For any given moment shown in the timestamps in the data, one row is logged to reflect the traffic situation and another row to reflect the traffic-related event. You need to join the data into one table in order to easily detect how the events on a given road are impacting the traffic.

Note

The data used in this example is a sample with limited size.

To replicate this scenario, ensure that the Studio to be used has the appropriate right to read and write data in that Hadoop distribution and then proceed as follows:

Linking the components

  1. In the Integration perspective of Talend Studio, create an empty Job, named pigweather for example, from the Job Designs node in the Repository tree view.

    For further information about how to create a Job, see the Talend Studio User Guide.

  2. Drop two tPigLoad components, tPigMap and two tPigStoreResult onto the workspace.

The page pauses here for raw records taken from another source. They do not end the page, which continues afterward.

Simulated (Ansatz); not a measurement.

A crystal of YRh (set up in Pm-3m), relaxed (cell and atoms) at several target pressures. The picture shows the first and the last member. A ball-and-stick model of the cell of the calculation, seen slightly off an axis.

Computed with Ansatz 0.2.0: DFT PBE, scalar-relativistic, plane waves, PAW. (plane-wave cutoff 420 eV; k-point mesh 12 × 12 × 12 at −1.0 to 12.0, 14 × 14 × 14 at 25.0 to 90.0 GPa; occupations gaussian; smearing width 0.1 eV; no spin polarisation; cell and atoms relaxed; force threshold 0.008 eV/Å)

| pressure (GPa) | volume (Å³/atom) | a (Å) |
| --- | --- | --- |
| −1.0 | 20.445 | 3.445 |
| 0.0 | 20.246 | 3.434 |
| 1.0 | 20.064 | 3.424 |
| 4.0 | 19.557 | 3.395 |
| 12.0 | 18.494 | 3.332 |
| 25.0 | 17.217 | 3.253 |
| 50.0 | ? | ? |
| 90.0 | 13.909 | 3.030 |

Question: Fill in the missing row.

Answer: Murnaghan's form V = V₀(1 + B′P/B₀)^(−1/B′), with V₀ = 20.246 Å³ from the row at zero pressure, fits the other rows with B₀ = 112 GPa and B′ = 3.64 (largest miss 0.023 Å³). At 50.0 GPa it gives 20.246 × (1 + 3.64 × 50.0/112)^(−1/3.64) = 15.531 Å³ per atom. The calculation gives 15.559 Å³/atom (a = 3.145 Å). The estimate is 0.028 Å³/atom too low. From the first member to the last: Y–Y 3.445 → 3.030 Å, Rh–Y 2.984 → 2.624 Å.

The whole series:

    The components can be labelled if needs be. In this scenario, we label the two tPigLoad components as traffic and event, respectively, which load accordingly the traffic data and the related event data. Then we label the two tPigStoreResult components as normal and jam, respectively, which write accordingly the results to the Hadoop distribution to be used. For further information about how to label a component, see the Talend Studio User Guide.

  3. Right-click the tPigLoad component labeled traffic to connect it to tPigMap using the Row > Pig combine link from the contextual menu.

  4. Repeat this operation to link the tPigLoad component labeled event to tPigMap, too. As this is the second link created, it becomes automatically the lookup link.

  5. Use the Row > Pig combine link again to connect tPigMap to each of the two tPigStoreResult components.

    You need to name these links in the dialog box popped up once you select the link type from the contextual menu. In this scenario, we name the link to tPigStoreResult labeled normal as out and the link to tPigStoreResult labeled jam as reject.

Configuring tPigLoad

Loading the traffic data

  1. Double-click the tPigLoad labeled traffic to open its Component view.

  2. Click the button next to Edit schema to open the schema editor.

  3. Click the button three times to add three rows and in the Column column, rename them as date, street and traffic, respectively.

  4. Click OK to validate these changes.

  5. In the Mode area, select the Map/Reduce option, as we need the Studio to connect to a remote Hadoop distribution.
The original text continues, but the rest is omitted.